London - Away from the glitz and glamour of the Rugby World Cup, an experiment that could have a major influence on the way the game is approached at all levels is being played out against the backdrop of the Welsh valleys.
The semi-professional Welsh Principality League is a guinea pig for new trials in the laws this season, including awarding six points for a try and two points for a penalty and a drop goal, that may, according to the man overseeing them, make the sport more attractive.
"We are all positive about it," said Wales Rugby Union (WRU) national match officials manager Nigel Whitehouse who sits on World Rugby's laws panel.
The aim of the new system is to test whether offering more points for tries and fewer for kicks at goal leads to a more open and attack-focused game with increased ball-in-play time.
"We continually have to look at the game to see how we can make it better for all involved. So from my perspective these are serious trials," Whitehouse told Reuters.
"All the coaches and players I have spoken to over the summer opened their arms (to the idea).
"It's great to see World Rugby, through these trials, trying to be positive and make rugby attractive as possible, not only to play in but for spectators as well," he added.
Winger Alex Webber, from champions Pontypridd, scored the first six-point try on the opening weekend of the season earlier this month.
Ponty ran in nine tries in thumping Llanelli 68-32, a game where no penalties were kicked, and they followed up this weekend with a 50-0 demolition of Bridgend.
Whitehouse said that while it was too early to see any pattern emerging, it was noticeable teams were not kicking at goal as much, preferring instead to be positive and kick for territory.
Other law changes are also being introduced in the trials, with uncontested scrums involving eight players from each team and a penalty try that will automatically be an eight-point score with no conversion to be taken.
World Rugby told Reuters the governing body was "delighted" the WRU had volunteered for the trials "which will give us a high-level of competition to evaluate the outcomes".
Whitehouse said frequent data would be sent back to World Rugby.
"It's important for us as lawmakers to try and make the game attractive for everyone involved," he said.
"Rugby is one of the greatest team sports in the world but at the end of the day it's also a business and we need people through the turnstiles to come and watch our game at all levels.

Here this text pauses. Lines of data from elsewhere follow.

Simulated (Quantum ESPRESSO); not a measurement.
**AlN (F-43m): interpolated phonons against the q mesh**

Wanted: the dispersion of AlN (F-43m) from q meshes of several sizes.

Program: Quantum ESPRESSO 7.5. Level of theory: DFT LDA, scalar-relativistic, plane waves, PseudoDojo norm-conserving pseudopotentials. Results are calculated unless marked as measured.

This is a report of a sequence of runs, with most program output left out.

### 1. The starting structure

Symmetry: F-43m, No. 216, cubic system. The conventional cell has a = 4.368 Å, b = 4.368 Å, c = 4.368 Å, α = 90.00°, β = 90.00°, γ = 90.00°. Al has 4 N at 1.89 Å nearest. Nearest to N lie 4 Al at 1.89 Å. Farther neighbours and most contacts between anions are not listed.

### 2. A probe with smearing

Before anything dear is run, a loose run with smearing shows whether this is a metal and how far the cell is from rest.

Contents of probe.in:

"Whether fans pay £80 for a test match or £5 to watch their local club they want to see a good game of rugby. They don't want to see dour games."
The early days of the sport were more about kicking contests. In 1871 the first Rugby Football Union (RFU) law stated that a game would be decided by the number of 'goals' scored only.
A try was worth one point from 1886 to 1891 and then in 1893 the RFU and WRU increased the value for a try from two to three points. This became globally sanctioned the following year.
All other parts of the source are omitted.